Tuesday 10 September 2024

CBR16 Book 55: "Touch Not the Cat" by Mary Stewart

Page count: 400 pages
Rating: 3 stars

Nowhere Book Bingo: From the decade I was born (1970s)
Smart Bitches Book Bingo: Published in 2000 or earlier (first published 1976)
CBR16 Bingo: Vintage (published 48 years ago)

Briony Ashley is working in Portugal when she recieves word that her father has died, in what appears to be a hit-and-run accident. Her father didn't die instantly, but had time to ramble some strange and slightly mysterious things, among them a warning that Briony needs to be careful. She goes home to what is now her cottage, bordering Ashley Court, the large and expensive estate her father could really only keep by renting out parts of it to wealthy Americans, and letting the National Trust conduct guided tours in other parts of it. Briony is rather relieved that the estate will no longer be her responsibility, and doesn't begrudge her male cousins the inheritance at all. However, she is a bit taken aback when she discovers that several valuable artifacts have been removed from the house. Have they been stolen?
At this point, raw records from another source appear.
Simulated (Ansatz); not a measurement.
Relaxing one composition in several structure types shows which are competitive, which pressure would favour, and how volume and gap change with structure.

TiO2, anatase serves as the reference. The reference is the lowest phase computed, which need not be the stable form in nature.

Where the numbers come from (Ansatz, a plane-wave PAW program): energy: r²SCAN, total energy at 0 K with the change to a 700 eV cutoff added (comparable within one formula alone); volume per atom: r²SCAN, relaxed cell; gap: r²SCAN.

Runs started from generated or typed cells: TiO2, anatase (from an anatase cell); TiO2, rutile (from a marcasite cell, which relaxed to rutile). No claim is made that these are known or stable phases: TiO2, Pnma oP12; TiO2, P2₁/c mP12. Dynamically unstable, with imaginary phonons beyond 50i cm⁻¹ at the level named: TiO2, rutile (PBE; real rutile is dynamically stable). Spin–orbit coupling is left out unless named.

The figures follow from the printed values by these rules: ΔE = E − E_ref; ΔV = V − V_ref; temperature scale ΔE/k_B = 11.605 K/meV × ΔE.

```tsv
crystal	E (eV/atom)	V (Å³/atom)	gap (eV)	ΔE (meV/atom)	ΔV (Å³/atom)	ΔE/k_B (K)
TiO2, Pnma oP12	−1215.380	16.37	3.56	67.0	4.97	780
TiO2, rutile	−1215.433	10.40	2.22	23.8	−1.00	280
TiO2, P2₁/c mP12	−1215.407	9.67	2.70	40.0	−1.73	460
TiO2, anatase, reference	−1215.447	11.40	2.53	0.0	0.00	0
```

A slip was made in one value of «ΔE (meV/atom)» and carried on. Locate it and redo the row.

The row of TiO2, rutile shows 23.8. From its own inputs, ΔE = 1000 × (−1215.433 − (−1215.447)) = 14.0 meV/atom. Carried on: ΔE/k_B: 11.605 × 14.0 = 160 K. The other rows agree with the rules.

It seems to be an occasional family trait in the Ashley family, going back generations, that some of them have the "sight", that grants them premonitons, and sometimes the ability to telepathically communicate with other family members. Briony has been using this gift since she was a child, able to transmit words and emotions to another, who by now she just calls 'lover' in her mind. She doesn't know the actual identity of her secret telepathic friend, but since the "sight" only seems to be shared by other Ashleys, this 'lover' is most likely one of her three male cousins. Since Briony in time also becomes convinced that one or several of these cousins were responsible for her father's untimely death, the whole telepathic soulmate that she's never actually confirmed the identity of, but who may be a close blood relation gets a bit squicky. 

I've only read one other Mary Stewart mystery, and Madam, Will You Talk? was a lot more batshit than this. In the previous novel, in between chain-smoking from waking up to literally being in bed in the evening, the heroine thought the love interest might be a murderer stalking her through Europe. Here the potential love interest's true identity isn't revealed until about two thirds of the way through, but it's strongly implied that said person may also be a murderer, and even overlooking that, he's one of Briony's cousins. 

There was a much more convoluted plot in the previous book I read, here a lot of the plot is quite slow, and while I see what the author was trying to do with the little snippets of a story from the late 19th Century included at the end of each chapter, I don't think it worked very well and felt rather unneccessary on the whole. Because I bought a whole load of Mary Stewart mysteries in an e-book sale a while back, I'm sure I'll be reading more of them eventually. At the moment, however, I finished this book mainly because it fit into three different bingo challenges. 

Judging a book by its cover: This book came out in the 1970s and consequently has had a number of covers, some of them more baffling and crazy than the next. The cover of my edition is a fairly boring one, with a grave in the foreground and some houses from an English village in the background. Nothing here screams romantic mystery with mild paranormal elements.